Despite the widespread use of coupons today, they came from very humble beginnings. In 1887, Coca-Cola offered a free glass of coke as part of a paper-based promotion; that paper scrip was the first known coupon!
That led to the creation of the Nielsen Coupon Clearing House (NCH) and the eventual addition of coupons to newspapers. Over time, coupon popularity exploded. By 1997, National Coupon Month was born. And today, coupons can be found everywhere — even on our cell phones!
And while ads from some of America’s biggest stores — including Target, Walgreens, and Walmart — continue to remain among the best places for finding deals, when it comes to discovering other reputable outlets offering money-saving coupons and other bargains, the Internet is an important resource too.
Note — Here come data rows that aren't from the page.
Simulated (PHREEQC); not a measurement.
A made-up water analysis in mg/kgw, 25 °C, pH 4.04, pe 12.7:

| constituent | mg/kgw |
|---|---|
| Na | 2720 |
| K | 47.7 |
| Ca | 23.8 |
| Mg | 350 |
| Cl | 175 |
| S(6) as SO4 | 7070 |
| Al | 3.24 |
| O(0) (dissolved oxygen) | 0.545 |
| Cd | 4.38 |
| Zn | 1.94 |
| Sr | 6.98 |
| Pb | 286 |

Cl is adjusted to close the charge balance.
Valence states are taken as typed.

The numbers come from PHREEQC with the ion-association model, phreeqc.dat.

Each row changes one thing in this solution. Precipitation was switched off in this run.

In fact, a recent survey by Frugaa.com revealed that shoppers are making the most of online options. The survey found that 74% of consumers search multiple online coupons from sources like coupon websites, mobile apps and social media platforms each week for attractive discounts deals. The survey revealed several other things that could change the way you think about coupon clipping. Here are just a few of them:
They entice consumers to try new products. It turns out that 88% of people try new products simply because a coupon was offered for it. The reason for this is because coupons not only save money for consumers, but they also promote the product and make the idea of purchasing it much more appealing instead of risky.
They make shopping more enjoyable. As you might expect,90% of all consumers say they use coupons to save money — and 68% of those consumers say enjoy clipping coupons. The survey also found that 28% of us spend more than 15 minutes engaging in coupon-related activities.
The older you are, the more likely you are to use a coupon. Again, not surprisingly, the survey also found that Baby Boomers — those born before 1964 — are the biggest coupon users. In fact, 94% of all Baby Boomers use coupons. Compare that to Generation X — those born between 1964 and 1984 — where only 79% say they do the same. On the other hand, Millennials (those born after 1984) are the least likely to use coupons: just 48%.
Paper coupons are used more than digital ones. Even though we live in the digital age, it is a bit of a surprise to see that 89% of consumers use paper coupons — and that paper coupon usage has actually increased by 26% over the past decade. Meanwhile, only 63% of shoppers say they use paperless versions. However, one nod to the digital age is that the number of people who use also their mobile phones to store their shopping lists has increased 10% since the end of the Great Recession in 2009.